By Andre Aciman
Friendship, loyalty, the feeling of belonging, and how tenuous these concepts are in reality for the faint at heart, are central to Andre Aciman's latest novel, Harvard Square.
In the summer of 1977, a Jewish graduate student at Harvard from Alexandria, Egypt, who will never go home, is hit by the summer doldrums. He has failed his comprehensives, has one more chance to pass them and needs to read like a fiend all summer. So of course he would rather be doing anything else.
Drawn to a cafe that reminds him of home, he meets a loud, abusive Tunisian Arab who commands the attention of everyone around, especially the women. Kalaj is a cabdriver, but he knows more about many things than just about everyone else. And doesn't mind telling them so.
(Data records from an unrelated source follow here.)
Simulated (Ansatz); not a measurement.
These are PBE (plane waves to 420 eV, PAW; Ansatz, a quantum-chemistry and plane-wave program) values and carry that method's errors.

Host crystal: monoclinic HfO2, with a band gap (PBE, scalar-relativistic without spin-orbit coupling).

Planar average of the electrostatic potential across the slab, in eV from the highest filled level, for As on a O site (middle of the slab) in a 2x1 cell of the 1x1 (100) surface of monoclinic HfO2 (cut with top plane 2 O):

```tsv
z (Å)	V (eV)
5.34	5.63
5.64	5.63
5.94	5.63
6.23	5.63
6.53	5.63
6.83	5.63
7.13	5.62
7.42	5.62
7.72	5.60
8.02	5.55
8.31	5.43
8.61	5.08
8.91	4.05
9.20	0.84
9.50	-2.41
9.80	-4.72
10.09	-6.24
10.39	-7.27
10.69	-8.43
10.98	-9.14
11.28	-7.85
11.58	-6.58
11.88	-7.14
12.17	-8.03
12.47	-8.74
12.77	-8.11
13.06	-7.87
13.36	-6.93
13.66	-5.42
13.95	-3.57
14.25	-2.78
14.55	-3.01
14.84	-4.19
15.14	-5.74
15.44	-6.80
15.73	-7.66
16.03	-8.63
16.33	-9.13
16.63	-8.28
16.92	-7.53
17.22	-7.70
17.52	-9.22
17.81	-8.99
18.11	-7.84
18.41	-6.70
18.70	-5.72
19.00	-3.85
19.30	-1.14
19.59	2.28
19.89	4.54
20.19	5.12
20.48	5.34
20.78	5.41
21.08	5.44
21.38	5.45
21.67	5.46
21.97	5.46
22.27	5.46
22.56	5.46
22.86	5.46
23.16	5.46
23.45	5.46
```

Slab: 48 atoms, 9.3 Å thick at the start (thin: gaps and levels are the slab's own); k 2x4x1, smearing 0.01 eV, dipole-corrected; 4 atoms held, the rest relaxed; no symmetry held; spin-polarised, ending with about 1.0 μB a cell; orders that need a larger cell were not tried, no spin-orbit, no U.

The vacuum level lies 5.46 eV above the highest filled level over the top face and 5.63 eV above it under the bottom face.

He's also a performance artist who adores women; his every public move is calculated to draw their attention and flirt until they go off together. Kalaj is mesmerizing to our narrator.
Their acquaintance becomes a friendship of opposites, an academic and cabdriver, Jew and Arab, quiet and boisterous, wavering and steadfast, one with a green card and the other without.
The themes in Aciman's story are well-served by the story of the two young men at turning points in their lives. The academic does not turn his back on Harvard, only on people. Kalaj, after being so vigorously a critic of the ersatz United States and everything it stands for, falls whole-heartedly when he is accepted into the narrator's world.
Aciman does at least as much, if not more, tell rather than show in his story, but with a purpose. The emotions, the observations, the reflections are at the heart of what Aciman's narrator is trying to recapture in the story of that long-ago summer. It's told as a flashback, with the endpieces being the older man bringing his son to Harvard during the child's college search. The narrator is searching to feel all those feelings again as much as he is weaving a narrative.
Aciman does not name his narrator. This helps reinforce the universal human qualities of his narrator, who spends that summer both knowing how fortunate he is to be at Harvard studying what he wants, while also regretting that he can't have other kinds of lives as well. His life, even when he makes choices, is not a life like the one lived by Kalaj, who lives for the moment, who lives each moment to the fullest, who is larger than life to everyone.
Aciman does a wonderful job of capturing that feeling of being in a place where you feel you will be unmasked as a fraud, that everyone will know you don't really belong there, and how empowering it feels to get away with any slight action that makes it look like you do belong. This works as well for the Harvard academic setting as it does for an ex-pat living in a foreign country.
Another aspect of the novel that worked well was that feeling of befriending someone as magnetic as Kalaj. It may initially feel like being on top of the world that such a strong personality wants to spend time with you. But does it feel the same after you realize that friend has sucked up all the oxygen in the world? What to do if you are both proud and ashamed of knowing such a person? A book that leads to wondering about such things is one well worth spending time in.